Several Pros and Cons
There are several pros and cons to both styles of toilets – 1.28 GPF units, and 1.6 GPF units. Each has their benefits and downfalls. Let’s take a closer look at the two.
1.28 GPF Toilets
|Use less water||May require more maintenance|
1.6 GPF Toilets
|Effective, strong flush||Can be loud|
|Maintenance less common||Uses more water|
Use caution when looking to purchase a 1.28 GPF toilet, as only the most popular brands (TOTO and American Standard) carry the most efficient models. Other manufacturers do not typically implement high-end flushing technologies, meaning you may need to utilize two flushes to eliminate all waste.
Frequently Asked Questions
Are 1.6 GPF Toilets Allowed in California?
1.6 GPF toilets are not available in California, due to the California Energy Commission. All units sold within the state must use 1.28 gallons of water per flush or less.
What’s the Highest GPF Toilet?
Most toilets today use up to 1.6 gallons per flush. However, some older models can use as much as 4 gallons or more, which leads to lots of money wasted at the end of the year, especially if you live in a large family.
Do High-Efficiency Toilet Save Money?
Yes – as discussed, by consuming 20% less water with each flush, you’ll save on your water bills every year. Further, depending on your location, you could be eligible for additional rebates through the EPA’s WaterSense program.
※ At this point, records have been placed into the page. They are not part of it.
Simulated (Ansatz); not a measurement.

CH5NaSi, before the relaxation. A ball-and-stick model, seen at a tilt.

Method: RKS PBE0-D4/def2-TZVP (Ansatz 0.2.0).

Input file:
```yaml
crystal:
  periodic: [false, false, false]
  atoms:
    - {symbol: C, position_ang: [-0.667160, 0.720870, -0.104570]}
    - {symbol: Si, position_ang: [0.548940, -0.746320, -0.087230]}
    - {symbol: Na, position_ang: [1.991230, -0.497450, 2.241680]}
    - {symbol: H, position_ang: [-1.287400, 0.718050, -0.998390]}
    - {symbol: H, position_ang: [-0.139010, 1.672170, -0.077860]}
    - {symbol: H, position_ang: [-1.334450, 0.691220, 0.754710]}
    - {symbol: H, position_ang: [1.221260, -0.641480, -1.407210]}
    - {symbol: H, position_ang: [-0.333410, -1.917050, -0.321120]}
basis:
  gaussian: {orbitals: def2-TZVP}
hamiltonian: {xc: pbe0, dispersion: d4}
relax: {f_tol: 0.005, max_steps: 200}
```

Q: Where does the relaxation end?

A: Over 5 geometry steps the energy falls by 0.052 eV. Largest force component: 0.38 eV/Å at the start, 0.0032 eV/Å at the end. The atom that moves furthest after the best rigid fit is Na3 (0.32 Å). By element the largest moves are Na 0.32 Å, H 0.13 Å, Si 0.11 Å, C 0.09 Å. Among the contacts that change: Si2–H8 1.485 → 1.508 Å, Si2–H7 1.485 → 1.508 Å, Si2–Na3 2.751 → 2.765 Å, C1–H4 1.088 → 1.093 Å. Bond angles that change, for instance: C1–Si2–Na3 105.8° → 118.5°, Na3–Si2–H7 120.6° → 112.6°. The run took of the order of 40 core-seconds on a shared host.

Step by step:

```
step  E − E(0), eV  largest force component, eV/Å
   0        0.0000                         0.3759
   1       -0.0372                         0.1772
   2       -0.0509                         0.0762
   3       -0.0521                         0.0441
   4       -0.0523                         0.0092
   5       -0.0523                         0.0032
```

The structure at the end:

1.28 GPF toilets have several advantages. If you are in the market for a quiet, eco-friendly toilet that uses a minimal amount of water without sacrificing performance, a 1.28 GPF model is an excellent choice.
If you are unable to find a 1.28 GPF model from a top brand (TOTO or American Standard), it may be worth considering a 1.6 GPF model if flush efficiency is not a priority for you.